By Connor Sheets
Alabama Media Group
ETOWAH COUNTY, Ala. — Nine Alabama sheriffs have sent the state signed affidavits stating that they will use state jail food funds only to feed state inmates.
Gov. Kay Ivey updated the affidavits - which county sheriffs must sign to receive the state inmate-feeding money - last month to include an “oath” that they will not use the funds for any other purpose.
The move was an attempt to put an end to some sheriffs’ longstanding practice of pocketing “excess” state money they receive to feed state inmates in their county jails but do not use for that purpose. The practice has been a major point of controversy in Alabama since AL.com reported in March that Etowah County Sheriff Todd Entrekin had pocketed more than $750,000 worth of inmate-feeding funds over the previous three years and proceeded to purchase a $740,000 beach house in September 2017.

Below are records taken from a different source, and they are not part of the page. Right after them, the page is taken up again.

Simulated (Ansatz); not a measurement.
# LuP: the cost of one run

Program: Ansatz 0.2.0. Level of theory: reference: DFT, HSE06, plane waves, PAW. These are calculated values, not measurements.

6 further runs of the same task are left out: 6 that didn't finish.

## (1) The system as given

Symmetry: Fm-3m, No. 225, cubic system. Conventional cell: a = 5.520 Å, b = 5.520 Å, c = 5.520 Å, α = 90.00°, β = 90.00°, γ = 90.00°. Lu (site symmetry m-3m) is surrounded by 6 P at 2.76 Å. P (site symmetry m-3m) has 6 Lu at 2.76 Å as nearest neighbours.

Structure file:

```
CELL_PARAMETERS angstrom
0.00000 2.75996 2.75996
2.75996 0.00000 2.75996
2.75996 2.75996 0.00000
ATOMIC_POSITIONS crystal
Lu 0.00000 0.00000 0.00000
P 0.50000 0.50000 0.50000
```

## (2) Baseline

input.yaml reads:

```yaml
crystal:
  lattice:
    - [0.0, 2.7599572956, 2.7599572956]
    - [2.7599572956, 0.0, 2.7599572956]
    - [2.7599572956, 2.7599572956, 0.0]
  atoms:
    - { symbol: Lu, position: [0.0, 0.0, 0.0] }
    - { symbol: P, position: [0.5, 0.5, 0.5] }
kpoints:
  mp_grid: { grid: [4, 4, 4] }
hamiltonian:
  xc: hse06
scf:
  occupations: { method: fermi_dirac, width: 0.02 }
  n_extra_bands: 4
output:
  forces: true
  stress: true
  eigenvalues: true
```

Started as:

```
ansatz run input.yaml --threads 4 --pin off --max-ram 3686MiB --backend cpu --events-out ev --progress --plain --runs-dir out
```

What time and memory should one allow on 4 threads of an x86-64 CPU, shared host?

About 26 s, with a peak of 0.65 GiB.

Morgan County Sheriff Ana Franklin ran into trouble in federal court over a dispute that involved, among other things, her using the jail food fund to invest in a crooked car lot.
Advocates and other observers initially expressed concern about whether sheriffs would try to resist the move. But the office of state Comptroller Kathleen Baxter had already received nine signed affidavits by Friday afternoon. The sheriffs reported the number of state inmates housed in their county jails in August and requested reimbursement by the state at a rate of $1.75 per inmate per day.
So far, the sheriffs of Bullock, Cherokee, Chilton, Clay, Covington, DeKalb, Escambia, Shelby and Sumter counties have complied with Ivey’s new policy.
The sheriffs of Alabama’s 57 other counties have yet to send the state affidavits for the cost of feeding state inmates in August.
That is not unusual, though, according to Baxter, who said that sheriffs can submit the affidavits as often as they like, as long as the state receives them by the end of each fiscal year.
“The sheriffs will request reimbursement whenever they want to,” Baxter told AL.com Friday. “So the sheriffs could wait an entire year to request their reimbursement, or they could do it monthly or they could do it quarterly. They don’t have to do it every month ... If they want the money they’ll have to fill out the forms.”
Sheriff’s offices in a number of counties, including Jefferson and Montgomery, have long turned any money allocated to feed inmate that is not used for that purpose over to their respective county governments.
Last month, Ivey announced that as of Sept. 1 the affidavits would include new language stating that sheriffs take an “oath” that the state funds will only be spent only on “food for prisoners in the county jail” and “preparing food, serving food and other service incident to the feeding of prisoners.” The previous version of the affidavit did not include language that restricted what the money could be spent on.
Ivey applauded the nine sheriffs for signing and submitting the new affidavit forms.
“It is great to see that sheriffs are supporting my decision and ensuring that public funds are being used for public purposes,” she said in a Friday statement. “We must do what is right by the people of Alabama and be good stewards of tax payer dollars.”
The affidavit only applies to funds sheriffs use to feed state inmates in their county jails. As such, it does not apply to funds provided to sheriffs by federal, county or municipal governments to feed any of their inmates housed in the jails.